BERLIN: Germany’s new Parliament elected Wolfgang Schaeuble, the country’s longtime finance minister, as its speaker Tuesday while the nationalist Alternative for Germany party declared that a “new era” had begun as its lawmakers took their seats for the first time.
The opening session provided a taste of a more raucous atmosphere under the dome of Berlin’s Reichstag building, even though a new government will not be in place for weeks or even months.
Schaeuble, a member of Chancellor Angela Merkel’s conservative bloc, told lawmakers that a respectful style would be important in the new Parliament.

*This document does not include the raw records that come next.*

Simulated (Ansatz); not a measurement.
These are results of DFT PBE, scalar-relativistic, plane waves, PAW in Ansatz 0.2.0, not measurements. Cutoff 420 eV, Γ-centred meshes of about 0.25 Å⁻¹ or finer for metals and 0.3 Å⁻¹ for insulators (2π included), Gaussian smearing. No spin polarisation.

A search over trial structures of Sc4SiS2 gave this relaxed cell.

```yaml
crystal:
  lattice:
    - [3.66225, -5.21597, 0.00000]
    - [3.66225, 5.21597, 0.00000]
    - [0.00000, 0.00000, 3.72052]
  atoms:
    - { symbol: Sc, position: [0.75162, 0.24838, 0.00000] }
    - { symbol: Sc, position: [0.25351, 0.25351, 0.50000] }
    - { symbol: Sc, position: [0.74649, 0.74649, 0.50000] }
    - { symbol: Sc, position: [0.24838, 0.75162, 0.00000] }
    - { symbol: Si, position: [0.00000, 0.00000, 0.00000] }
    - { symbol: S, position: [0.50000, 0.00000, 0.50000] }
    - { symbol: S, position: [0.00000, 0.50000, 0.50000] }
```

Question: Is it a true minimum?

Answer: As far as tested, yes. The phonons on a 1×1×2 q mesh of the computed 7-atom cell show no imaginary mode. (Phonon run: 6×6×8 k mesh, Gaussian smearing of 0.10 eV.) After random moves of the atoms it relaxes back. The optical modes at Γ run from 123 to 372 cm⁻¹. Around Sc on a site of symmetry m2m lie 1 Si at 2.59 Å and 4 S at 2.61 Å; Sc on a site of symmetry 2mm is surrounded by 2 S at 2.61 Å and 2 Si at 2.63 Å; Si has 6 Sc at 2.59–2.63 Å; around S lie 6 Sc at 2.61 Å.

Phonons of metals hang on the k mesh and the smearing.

“Democratic argument is necessary, but it is argument according to rules,” he said. “It comes with a readiness to respect democratic procedures, and not to denounce the majority decisions that are made as illegitimate, or a betrayal, or whatever.”
The new lower house has 709 lawmakers, a record size. It has six caucuses, up from four in the previous Parliament.
It includes 92 lawmakers from Alternative for Germany, or AfD, the first party to the right of Merkel’s conservatives to enter Parliament in 60 years.
AfD won 12.6 percent of the vote last month after a campaign that centered on loud criticism of Merkel and her 2015 decision to allow large numbers of migrants into Germany, but also harnessed wider discontent with established politicians.
“The old Parliament, in which you were able to sort out everything among yourselves and push away competition... has been voted out,” AfD chief whip Bernd Baumann told lawmakers.
“The people have decided and now a new era is beginning,” he said.
Baumann complained that Parliament’s rules were changed earlier this year to have the longest-serving lawmaker, rather than the oldest as was previously the case, open the first session. Under the old rules, an AfD lawmaker would have had the opening speech.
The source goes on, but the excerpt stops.